Video / Buying Guide

How to Use your iPad to Record Video

Go to nearly any tourist attraction these days, and you will see quite a few people taking pictures and video with their iPads. Now, I’ve groaned to myself in the past whenever I’d see that transpire, often thinking, “Why don’t they just use a real camera, or even a cell phone?” It seems so impractical to use an iPad, of all things. However, as iPads have grown in their processing abilities and their ubiquity, I have come to realize that with a little help from additional software and hardware, the iPad can be made into a powerful filmmaking tool. Not just for running ancillary apps to assist you in your filmmaking (as we’ve covered here), but as an actual video camera that can be used to tell your story.

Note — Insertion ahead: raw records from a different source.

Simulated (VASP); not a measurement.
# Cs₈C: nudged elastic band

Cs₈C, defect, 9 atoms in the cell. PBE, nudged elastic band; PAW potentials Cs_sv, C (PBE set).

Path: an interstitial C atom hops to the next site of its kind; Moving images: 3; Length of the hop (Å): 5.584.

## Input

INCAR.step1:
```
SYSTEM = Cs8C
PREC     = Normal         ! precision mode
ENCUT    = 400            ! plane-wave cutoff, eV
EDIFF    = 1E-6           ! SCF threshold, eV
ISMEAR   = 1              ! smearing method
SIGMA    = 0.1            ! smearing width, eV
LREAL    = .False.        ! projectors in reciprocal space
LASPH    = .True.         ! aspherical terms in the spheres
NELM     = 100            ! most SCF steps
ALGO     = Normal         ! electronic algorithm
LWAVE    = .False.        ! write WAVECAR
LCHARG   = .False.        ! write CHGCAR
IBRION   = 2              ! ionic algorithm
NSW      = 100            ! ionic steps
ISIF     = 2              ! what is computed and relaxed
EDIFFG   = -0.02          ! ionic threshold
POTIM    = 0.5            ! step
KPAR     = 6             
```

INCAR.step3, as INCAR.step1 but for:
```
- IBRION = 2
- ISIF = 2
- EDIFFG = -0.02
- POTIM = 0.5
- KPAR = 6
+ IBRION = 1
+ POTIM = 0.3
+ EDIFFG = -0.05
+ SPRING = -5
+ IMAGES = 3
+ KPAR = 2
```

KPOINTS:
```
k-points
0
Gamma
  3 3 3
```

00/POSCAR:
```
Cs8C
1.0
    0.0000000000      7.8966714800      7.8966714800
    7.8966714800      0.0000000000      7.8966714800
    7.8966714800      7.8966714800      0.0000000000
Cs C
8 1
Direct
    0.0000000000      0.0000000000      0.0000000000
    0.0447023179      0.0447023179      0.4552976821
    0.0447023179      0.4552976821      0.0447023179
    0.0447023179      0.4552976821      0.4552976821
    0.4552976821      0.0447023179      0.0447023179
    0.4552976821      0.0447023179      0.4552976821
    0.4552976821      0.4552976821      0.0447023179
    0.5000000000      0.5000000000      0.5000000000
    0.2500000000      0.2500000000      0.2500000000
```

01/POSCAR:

Ever since the capability for shooting HD-resolution video on iOS devices was introduced, filmmakers of all backgrounds put them to use in some form or fashion if the need arose. The iPhone, especially, has been used exclusively on countless productions ranging from small no-budget projects to high-end commercial shoots, like this one for Bentley Motors, shot entirely on iPhone 5s cameras. In 2012, the comparatively diminutive iPhone 4s showed that it could hang with the big boys at Zacuto’s Revenge of the Great Camera Shootout where they pitted it against industry-standard cameras like the ARRI Alexa and the Canon C300, which cost many, many times more. The shootout is definitely worth watching if you have the time. So, now that we’ve established that iOS devices can, in fact, shoot video that is useable in situations beyond tourist traps, let’s dive into how you can get some good quality, and even cinematic footage out of your iPad’s camera.

The first thing that should be understood about the iPad, to know what to expect of it is that, first and foremost, an iPad is a computer. Now, one can make an argument that any digital camcorder is a computer; however, those “computers” are purpose-built tools whose singular purpose is to record video. Their special internal hardware is programmed to perform that function and maybe a few others, besides. That internal hardware is then enclosed in an (ideally) ergonomic casing so it can be comfortably held for long periods of time and have accessories mounted on it. The body itself also has controls for the camcorder’s various functions, as well as mounting points so it can be supported by grip equipment, such as tripods. Some camcorders even have the ability to swap lenses and even image sensors for different image-making possibilities. Comparatively, the iPad is a flat slab of a chassis with one side dominated by a touchscreen, with the intention of being used held in the hand or resting on a flat surface; not ideal for holding out in front of you at a proper angle to capture video. However, the internal hardware and software is what can make the iPad shine. Unlike dedicated camcorders, with their discrete image-processing hardware, the iPad has much more computing power at its disposal, so with a little homework, you can put that hardware to good use recording video. To recap, the fact that the iPad is essentially a computer is its greatest weakness, but also its greatest strength.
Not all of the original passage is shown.